Station X– Jesus is stripped of his garments.  Pilate’s As Jesus is stripped of his clothes at Golgotha (cf. Mk 15:24, etc.), our thoughts turn once more to his Mother. They go back in time to the first days of this body which now, even before the crucifixion, is covered with wounds (cf. Is 52:14). The mystery of the Incarnation: the Son of God takes his body from the Virgin’s womb (cf. Mt 1:23; Lk 1:26-38). The Son of God speaks to the Father in the words of the Psalmist: “Sacrifice and offering you desired not; but a body you have prepared for me” (Ps 40:7; Heb 10:5). A man’s body is the expression of his soul. Christ’s body is the expression of his love for the Father: “Then I said, ‘Lo, I have come to do your will, O God” (Ps 40:7; Heb 10:7). “I always do what is pleasing to him ” (Jn 8:29). With every wound, every spasm of pain, every wrenched muscle, every trickle of blood, with all the exhaustion in its arms, all the bruises and lacerations on its back and shoulders, this stripped body is carrying out the will of both Father and Son. It carries out the Father’s will when it is stripped naked and subjected to torture, when it takes unto itself the immeasurable pain of a humanity profaned. The human body is profaned in any number of ways. At this Station we must think of the Mother of Christ, because in her womb, in her eyes and in her arms the body of the Son of God was most fully adored.

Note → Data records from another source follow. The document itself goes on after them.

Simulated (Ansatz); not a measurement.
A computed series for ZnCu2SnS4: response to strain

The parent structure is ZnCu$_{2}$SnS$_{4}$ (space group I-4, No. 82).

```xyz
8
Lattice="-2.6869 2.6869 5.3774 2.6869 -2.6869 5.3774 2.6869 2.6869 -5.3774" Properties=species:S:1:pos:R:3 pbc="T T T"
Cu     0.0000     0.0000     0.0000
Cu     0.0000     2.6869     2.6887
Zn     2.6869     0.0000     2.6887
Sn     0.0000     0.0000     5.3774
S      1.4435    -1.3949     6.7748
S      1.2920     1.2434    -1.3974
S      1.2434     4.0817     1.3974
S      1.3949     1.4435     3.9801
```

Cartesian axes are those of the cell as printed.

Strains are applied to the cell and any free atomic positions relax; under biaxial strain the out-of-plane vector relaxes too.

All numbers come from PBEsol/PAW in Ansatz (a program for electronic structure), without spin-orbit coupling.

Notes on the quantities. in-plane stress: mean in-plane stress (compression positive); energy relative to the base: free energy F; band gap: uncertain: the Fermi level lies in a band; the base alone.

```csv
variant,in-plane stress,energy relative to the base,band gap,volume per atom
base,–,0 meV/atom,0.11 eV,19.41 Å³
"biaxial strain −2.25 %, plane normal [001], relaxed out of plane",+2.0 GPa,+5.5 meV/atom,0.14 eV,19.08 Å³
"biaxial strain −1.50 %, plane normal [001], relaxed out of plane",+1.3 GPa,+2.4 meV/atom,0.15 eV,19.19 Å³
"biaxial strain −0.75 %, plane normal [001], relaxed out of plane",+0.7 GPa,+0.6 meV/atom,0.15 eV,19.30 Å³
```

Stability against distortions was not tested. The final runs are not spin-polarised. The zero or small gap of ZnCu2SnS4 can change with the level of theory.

Station XI– Jesus is nailed to the Cross. “They have pierced my hands and feet, I can count all my bones” (Ps 22:16-17). “I can count…”: how prophetic were these words! And yet we know that this body is a ransom. The whole of this body, its hands, its feet, its every bone, is a priceless ransom. The Whole Man is in a state of utmost tension: his bones, his muscles, his nerves, his every organ and every cell, is stretched and strained to breaking-point. “I, when I am lifted up from the earth, will draw all men to myself” (Jn 12:32). These words express the full reality of the crucifixion. And part of this reality is the terrible tension penetrating Christ’s hands, feet and every bone: driving its way into the entire body which, nailed like a mere thing to the beams of the Cross, is about to be utterly annihilated in the convulsive agony of death. And the whole of the world which Jesus wills to draw to himself enters into the reality of the Cross. The world is dependent on the gravitational pull of this body, which inertia now causes to sink lower and lower. The Passion of Christ Crucified lies precisely in this gravitational pull. “You are from below, I am from above” (Jn 8:23). From the Cross he says: “Father, forgive them, for they know not what they do” (Lk 23:34).

Station XII– Jesus dies on the Cross. Here we have the greatest, the most sublime work of the Son in union with the Father. Yes: in union, in the most perfect union possible, precisely at the moment when he cries: “Eloi, Eloi lama sabachthani” – “My God, my God, why have you forsaken me?” (Mk 15:34; Mt 27:46). This work finds expression in the verticality of his body stretched against the perpendicular beam of the Cross and in the horizontality of his arms stretched along the transverse beam. To gaze upon those arms one would think that in the effort they expend they embrace all humanity and all the world. They do indeed embrace it. Here is the man. Here is God himself. “In him we live and move and have our being” (Acts 17:28). In him: in those arms outstretched along the transverse beam of the Cross. The mystery of the Redemption. Nailed to the Cross, pinned in that terrible position, Jesus calls on the Father (cf. Mk 15:34; Mt 27:46; Lk 23:46). All his words bear witness that he is one with the Father. “I and the Father are one” (Jn 10:30); “Anyone who has seen me has seen the Father” (Jn 14:9); “My Father is working still, and I am working” (Jn 5:17).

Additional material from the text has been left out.